His comments Thursday at a nationally televised news conference appeared to be another effort to jumpstart a diplomatic solution to a confrontation sparked North Korea's warning that it might send missiles into waters near the U.S. territory of Guam, and President Donald Trump's belligerent Twitter threats to unleash "fire and fury" on the North.

Moon says he believes dialogue with North Korea can happen when North Korea stops missile and nuclear tests.

Moon was elected in May. He's a liberal who wants to engage the North. But his efforts have been met with a string of threats and missile tests as the North works to build nuclear-armed missiles that can reach the U.S. mainland.

11:45 p.m.

U.N. Secretary-General Antonio Guterres says tensions on the Korean peninsula are at their highest level in decades and it's important "to dial down the rhetoric and to dial up diplomacy."

The U.N. chief told reporters Wednesday that the world needs to heed the lessons of history and not repeat the mistakes that led to the Korean War, which started 67 years ago and killed more than 3 million people.

Guterres said that on Tuesday he told representatives of the countries in the stalled six-party talks - North Korea, South Korea, the U.S., Russia, China and Japan - that his "good offices are always available."

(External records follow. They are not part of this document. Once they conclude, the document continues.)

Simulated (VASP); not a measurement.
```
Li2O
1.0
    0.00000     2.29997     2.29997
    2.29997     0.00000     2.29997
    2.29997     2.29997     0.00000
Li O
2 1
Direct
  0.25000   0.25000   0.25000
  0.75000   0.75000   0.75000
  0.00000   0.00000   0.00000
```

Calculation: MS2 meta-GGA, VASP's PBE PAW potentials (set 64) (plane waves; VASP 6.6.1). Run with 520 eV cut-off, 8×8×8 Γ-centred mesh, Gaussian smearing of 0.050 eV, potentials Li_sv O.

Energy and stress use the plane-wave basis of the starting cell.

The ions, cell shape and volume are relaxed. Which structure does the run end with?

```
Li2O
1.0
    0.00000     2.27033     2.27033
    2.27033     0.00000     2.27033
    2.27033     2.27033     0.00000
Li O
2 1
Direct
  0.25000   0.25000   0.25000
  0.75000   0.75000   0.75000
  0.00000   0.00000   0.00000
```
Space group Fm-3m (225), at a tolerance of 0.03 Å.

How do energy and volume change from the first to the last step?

He said the international community must send a clear message to North Korea's leadership to comply with its international obligations, reopen communications and deescalate the situation,

8:10 p.m.

Russia says it's against further tightening sanctions on North Korea, warning that economic pressure on Pyongyang has reached its limit.

Russian Foreign Minister Sergey Lavrov warned Wednesday "we can't support ideas by some of our partners to suffocate North Korea economically with all the negative and tragic humanitarian consequences for its citizens."

Lavrov, speaking at a news conference in Moscow, added that the "potential for economic pressure has been practically exhausted" and emphasized the need to encourage political settlement.

He reaffirmed a call by China and Russia for the U.S. to suspend annual military exercises with South Korea in exchange for Pyongyang halting its missile and nuclear tests as a first step toward direct talks.


8 p.m.

President Donald Trump says in a tweet that North Korean leader Kim Jong Un "made a very wise and reasonable decision" amid indications his country has decided not to proceed with its multiple missile launch toward Guam.

Trump says: "The alternative would have been both catastrophic and unacceptable!"

During an inspection of the North Korean army's Strategic Forces, which handles the missile program, Kim praised the military for drawing up a "close and careful plan" and said Tuesday he would watch the "foolish and stupid conduct of the Yankees" a little more before deciding whether to order the missile test, according to the state-run Korean Central News Agency.